COLUMBIA, Mo. - Amir Ziv had his dream dashed by years of what he sees as government delays.
“I don’t mind regulation, I don’t mind things that make sense," Ziv said. "But when they don’t, you got to fight it.”
Ziv has filed a petition in small claims court seeking $5,000 from the city over a Community Development Block Grant loan he took out in 2008. Ziv claims that numerous delays he ran into while trying to build three cottage-style homes on Ridgeway Avenue that year led to his investor in the project withdrawing his support, scuttling the development altogether.
Ziv proposed the project, dubbed "Cozy Cottages," in 2008 after seeing a similar development in Washington state. The three homes would occupy a 1,600-square-foot lot as an affordable housing option in central Columbia.
Ziv secured a $6,800 loan from the city through the Community Development Block Grant home demolition program. Documents obtained by ABC 17 News show that the city paid Ziv's contractor for the work in October 2008. The demolition agreement states that the city would pay for 100 percent of the cost of demolition, provided that Ziv begin development within a year.
“If I would have started the project within a year, or built the first house within a year, that lien would have been taken away," Ziv said.
City council records show that the council at the time unanimously supported the project. Then-Mayor Darwin Hindman urged the city staff to find ways to make Ziv's project work, after Ziv complained to them of hold-ups. City staff, Ziv said, wanted him to follow subdivision regulations, including sewer and drainage requirements that apply to larger developments.
Costs began to build up, Ziv said. What he thought would be a months-long process to build three cottages became a multi-year negotiation with city staff to make it work. His investor left the project, putting an indefinite stop to Cozy Cottages.
Ziv tried to sell the land in December.
“I’m sitting on an empty lot," Ziv said. "I’m hemorrhaging money on it every month. I’ve got a mortgage on it. The title company calls me and says ‘Amir, you’ve got a lien on this house of like $6,800 bucks.’ Man, that’s got to be a mistake, we’ve got to look into that.”
Ziv said he paid back the lien in order to complete the sale, but decided to go to small claims court hoping to get a piece of it back.

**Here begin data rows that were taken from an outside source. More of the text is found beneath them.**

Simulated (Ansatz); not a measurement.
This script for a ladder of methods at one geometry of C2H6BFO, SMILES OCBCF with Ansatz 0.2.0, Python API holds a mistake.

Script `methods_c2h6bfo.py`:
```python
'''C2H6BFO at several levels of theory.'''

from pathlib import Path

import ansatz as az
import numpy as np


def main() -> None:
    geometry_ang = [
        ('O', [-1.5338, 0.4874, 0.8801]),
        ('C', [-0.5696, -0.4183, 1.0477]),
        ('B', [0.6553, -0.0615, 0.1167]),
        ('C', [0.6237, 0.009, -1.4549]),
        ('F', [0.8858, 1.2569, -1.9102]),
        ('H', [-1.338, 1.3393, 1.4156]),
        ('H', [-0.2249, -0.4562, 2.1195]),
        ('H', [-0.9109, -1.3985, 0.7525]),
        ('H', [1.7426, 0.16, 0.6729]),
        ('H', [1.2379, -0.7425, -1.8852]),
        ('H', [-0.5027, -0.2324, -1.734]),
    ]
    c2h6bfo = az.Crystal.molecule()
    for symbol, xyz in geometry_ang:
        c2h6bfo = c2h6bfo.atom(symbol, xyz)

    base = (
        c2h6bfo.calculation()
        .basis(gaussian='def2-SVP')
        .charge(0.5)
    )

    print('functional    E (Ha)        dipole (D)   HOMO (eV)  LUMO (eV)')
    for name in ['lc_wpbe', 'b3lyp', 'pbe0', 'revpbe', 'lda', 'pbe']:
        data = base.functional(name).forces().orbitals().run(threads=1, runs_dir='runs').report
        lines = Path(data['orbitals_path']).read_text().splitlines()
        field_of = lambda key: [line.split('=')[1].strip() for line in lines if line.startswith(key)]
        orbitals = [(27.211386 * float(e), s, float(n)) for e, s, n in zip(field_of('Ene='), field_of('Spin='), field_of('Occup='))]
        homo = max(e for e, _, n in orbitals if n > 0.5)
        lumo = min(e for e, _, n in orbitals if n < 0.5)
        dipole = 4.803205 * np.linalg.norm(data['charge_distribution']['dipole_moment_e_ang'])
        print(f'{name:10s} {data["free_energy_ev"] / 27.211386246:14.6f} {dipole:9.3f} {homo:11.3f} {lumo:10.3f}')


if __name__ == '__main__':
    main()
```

Money from the Community Development Block Grant program comes from the U.S. Housing and Urban Development. The city of Columbia uses them for a variety of housing projects, including home rehabilitation, demolition and ownership assistance. The demolition program offers the owners of dilapidated buildings a chance to tear down their home in specific areas of town, called the Neighborhood Response Team area.
"As the physical environment of the NRT area continues to improve, the city hopes that the crime rate in the area will reduce, and the number of owner-occupied homes will increase–both of these factors will be of tremendous benefit to the quality of life of the residents," the guidelines said. "Property values should also increase."
Randy Cole, the current administrator of the CDBG loan program, said he could not comment on Ziv's case. Assistant city attorney Steven Van Matre filed a response in court, claiming several defenses. Van Matre said it did take Ziv "some time to pursue his project but denies [the] City caused or contributed to the delay." The response also noted that the city's Planning and Zoning Commission voted against Ziv's request to rezone the land.
The city has loaned out thousands of dollars for home demolition. Central Missouri Community Action received a $10,230 to demolish a home on King Avenue. Boone County Family Resources got $19,680 to tear down a home on Apple Tree Lane.